When do we say YES and when do we say NO? Making choices can protect our self from unhappiness — or from happiness! Here are some quotes from writers about the values of saying yes or no. And you’ll notice some contradictions between the writers; these are offered as food for thought, not the final answer.
When you learn to say yes to yourself, you will be able to say no to others, with love.
Love yourself enough to set boundaries. Your time and energy are precious. You get to choose how you use it. You teach people how to treat you by deciding what you will and won’t accept.
Say Yes. Whatever it is, say yes with your whole heart & simple as it sounds that’s all the excuse life needs to grab you by the hands and start to dance.
I never intended to disappoint you. You created a one sided promise I never agreed to. Note to self: A request is not an obligation. A one-side promise is the recipe for resentment.
It takes effort to say no when our heart and brains and guts and, most important, pride are yearning to say yes. Practice.
For all that has been,
Thank you.
For all that is to come,
Yes!
I don’t know Who — or what — put the question, I don’t know when it was put. I don’t even remember answering. But at some moment I did answer Yes to Someone — or Something — and from that hour I was certain that existence is meaningful and that, therefore, my life, in self-surrender, had a goal.
In youth, it was a way I had,
To do my best to please.
And change, with every passing lad
To suit his theories.
But now I know the things I know
And do the things I do,
And if you do not like me so,
To hell, my love, with you.
…there are often many things we feel we should do that, in fact, we don’t really have to do. Getting to the point where we can tell the difference is a major milestone in the simplification process.
Never allow a person to tell you no who doesn’t have the power to say yes.
It takes true courage and real humility to say NO or YES!
This is what is hardest: to close the open hand because one loves.
It is good to be helpful and kindly, but don’t give yourself to be melted into candle grease for the benefit of the tallow trade.
A diary means yes indeed.
Honoring your own boundaries is the clearest message to others to honor them, too.
No is easier to do. Yes is easier to say.

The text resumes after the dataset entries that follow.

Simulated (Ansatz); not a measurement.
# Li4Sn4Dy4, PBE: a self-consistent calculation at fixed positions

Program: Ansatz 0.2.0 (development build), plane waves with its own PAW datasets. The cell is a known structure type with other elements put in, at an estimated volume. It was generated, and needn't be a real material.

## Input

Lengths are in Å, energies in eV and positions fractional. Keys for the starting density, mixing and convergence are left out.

When I claim more than what I can handle, I limit the opportunities for another person in my community.
It is the delusion that the self is so separate and fragile that we must delineate and defend its boundaries; that it is so small and so needy that we must endlessly acquire and endlessly consume; and that as individuals, corporations, nation-states, or a species, we can be immune to what we do to other beings.
Don’t be reckless with other people’s hearts, and don’t put up with people that are reckless with yours.
Not every opportunity it meant to be my assignment.
Saying yes all the time won’t make me Wonder Woman. It will make me a worn out woman.
Although the act of nurturing another’s spiritual growth has the effect of nurturing one’s own, a major characteristic of genuine love is that the distinction between oneself and the other is always maintained and preserved.
If you travel far enough, one day you will recognize yourself coming down the road to meet you and you will say yes.
All the mistakes I ever made in my life were when I wanted to say No, and said Yes.
What’s helped with saying no to others is asking myself first if I’m saying yes out of guilt or fear. If so, then it’s a polite no.
If you must say yes, say it with an open heart. If you must say no, say it without fear.
When you say YES to others, make sure you are not saying NO to yourself.
Sometimes we receive the power to say yes to life. Then peace enters us and makes us whole.
There is no meaningful yes unless the individual could also have said no.
People that hold onto hate for so long do so because they want to avoid dealing with their pain. They falsely believe if they forgive they are letting their enemy believe they are a doormat. What they don’t understand is hatred can’t be isolated or turned off. It manifests in their health, choices and belief systems. Their values and religious beliefs make adjustments to justify their negative emotions. Not unlike malware infesting a hard drive, their spirit slowly becomes corrupted and they make choices that don’t make logical sense to others. Hatred left unaddressed will crash a person’s spirit. The only thing he or she can do is to reboot, by fixing him or herself, not others. This might require installing a firewall of boundaries or parental controls on their emotions. Regardless of the approach, we are all connected on this “network of life” and each of us is responsible for cleaning up our spiritual registry.